ELLENVILLE – Voiced and seconded at a recent Town of Wawarsing Board meeting, the idea that what we see affects everything we think about something or someone — is indubitably true.
See a man on the street in ragged clothes, worn out shoes, and you may steer clear, right?
See the same person dressed neatly, whether its jeans and work shoes or suit and tie, and you will pass on by without a second thought.
The same thing applies to our towns and villages. Entering the Village of Ellenville from the north on Route 209, the first thing you see is the empty, long-shuttered bowling alley covered in plywood. On the other side of the road is a billboard with tattered fringe along the bottom and holes poking through. Now, neither of these eyesores are actually in the village itself, they sit right on the line, but they act as the depressing gateway to Ellenville.
Once past them, and into the village itself, normal businesses line the road. Marv’s auto repair hums day and night, the Dunkin Donuts is always busy, across the road a store displays used mowers and blowers depending on the season, the car wash, the competing dollar stores in their own plaza, hair dressing salons, the beer outlet, the mini mall, McDonalds, the Rite Aid… this may not be exactly beautiful, but it is lively.
Negatives come with the long dead Pizza Hut and boarded-up houses. The Channel Master/Schrade factory is almost gone now, revealing a vast (expensive) swathe of concrete that awaits a new purpose.

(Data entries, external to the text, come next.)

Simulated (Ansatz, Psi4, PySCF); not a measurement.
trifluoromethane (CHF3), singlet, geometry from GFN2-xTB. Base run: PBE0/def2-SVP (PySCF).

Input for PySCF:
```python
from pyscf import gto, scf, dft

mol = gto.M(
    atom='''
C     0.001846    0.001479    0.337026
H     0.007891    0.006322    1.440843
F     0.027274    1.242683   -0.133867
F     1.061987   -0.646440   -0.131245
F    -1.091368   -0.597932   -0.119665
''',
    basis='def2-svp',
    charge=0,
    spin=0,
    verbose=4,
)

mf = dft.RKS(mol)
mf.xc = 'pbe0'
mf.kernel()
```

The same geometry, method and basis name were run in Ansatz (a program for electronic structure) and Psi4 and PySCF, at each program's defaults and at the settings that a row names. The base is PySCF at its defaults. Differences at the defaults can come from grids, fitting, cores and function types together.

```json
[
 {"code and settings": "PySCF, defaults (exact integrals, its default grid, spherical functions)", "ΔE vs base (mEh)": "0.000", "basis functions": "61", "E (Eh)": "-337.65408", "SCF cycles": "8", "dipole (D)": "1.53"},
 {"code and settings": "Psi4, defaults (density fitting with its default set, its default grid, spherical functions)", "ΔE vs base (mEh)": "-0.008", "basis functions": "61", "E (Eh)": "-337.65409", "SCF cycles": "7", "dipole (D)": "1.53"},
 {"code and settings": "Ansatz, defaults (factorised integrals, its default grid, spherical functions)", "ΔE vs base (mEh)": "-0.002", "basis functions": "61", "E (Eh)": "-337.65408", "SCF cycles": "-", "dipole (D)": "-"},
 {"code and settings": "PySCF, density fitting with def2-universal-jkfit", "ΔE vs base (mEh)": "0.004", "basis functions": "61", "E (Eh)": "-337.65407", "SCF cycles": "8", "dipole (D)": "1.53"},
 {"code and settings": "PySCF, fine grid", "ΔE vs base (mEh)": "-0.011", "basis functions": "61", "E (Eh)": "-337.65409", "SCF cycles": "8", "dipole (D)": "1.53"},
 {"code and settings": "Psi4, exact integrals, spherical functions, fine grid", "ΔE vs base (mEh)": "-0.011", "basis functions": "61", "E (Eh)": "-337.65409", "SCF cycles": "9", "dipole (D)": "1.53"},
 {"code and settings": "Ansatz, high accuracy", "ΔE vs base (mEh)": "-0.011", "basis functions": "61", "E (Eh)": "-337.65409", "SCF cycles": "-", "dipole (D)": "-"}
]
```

Unfortunately, the bowling alley and tattered billboard have made the first impression, and the sheer prominence of the Pizza Hut reinforces it. "Perception is reality," said town board member Roger Buchwalter at a recent town board meeting, and he is correct. In Ellenville’s downtown, where 209 and 52 intersect, the Stewarts Shop is about to move and expand, which is encouraging. Along Canal Street, most storefronts are now occupied, though one or two still need sprucing up. But the new life in town can be let down by buildings left empty and uncared for, with peeling brown newspaper in the windows, or plywood.
Perception is something that all our towns work on. Some planning boards have justly-deserved reputations for intense guardianship of the entranceways to their towns. The Marbletown Planning Board has a fierce reputation that way. The applicants who sought to create a shopping precinct dominated by a tall Clocktower, on the now cleared and empty space just south of the established shops centered on Emmanuel’s Market and Rite Aid (now Walgreens), found that to be the case — to their cost — as they struggled between the board’s red lines on what zoning allows, and what they dreamed of. In the end they gave up on the clocktower and accepted considerably smaller buildings for their plan, which would all conform to a rural look, fitting in with Stone Ridge’s country village appearance. Thus, property values are maintained.
In Rochester, there has been an ongoing effort via the Hamlet of Accord Revitalization Project, to upgrade the look of the main street in Accord and refresh those houses, and seek occupants for empty storefronts. A meeting on April 18 at the Kerhonkson Fire House will be focused on the 209 corridor through Kerhonkson, with an eye to sharing ideas from businessfolk on revitalization with grant funding proposals in mind.
And back in the 1980s, the Hamlet of Pine Bush had a similar problem. Empty storefronts proliferated, as the first wave of Middletown malls killed off small retail all around them. At that time R.J. Smith and John Tarolli worked with a stage design artist to plan a renaissance. Property owners spruced up their buildings, the town got behind it, and in time the place revived and today most of the stores are occupied.
Ellenville has always been the biggest small place in this area, and the empty bowling alley is but one side of issues related to de-industrialization. Roger Buchwalter, the newest member of the Wawarsing Town Board was not afraid to nail it. "It’s time to enforce the building code. It’s time that village judges told absentee landlords to follow the code and clean their properties up." In the end, if the rules and regulations concerning building codes are not followed, then the appearance of the entire town or village is going to suffer. And at that point, leniency toward one owner turns into punishment for all the others who are doing the right thing and obeying the code. Fines for violations are the instrument at that end of things, but some paint, some inexpensive mural art, replacing tattered newspaper and haphazard plywood would help, too.
As Ellenville turns around, which we believe it will, finding its feet in a new way, in the new economy, attention to the gateways is going to be ever more important. No reason not to get started on that now.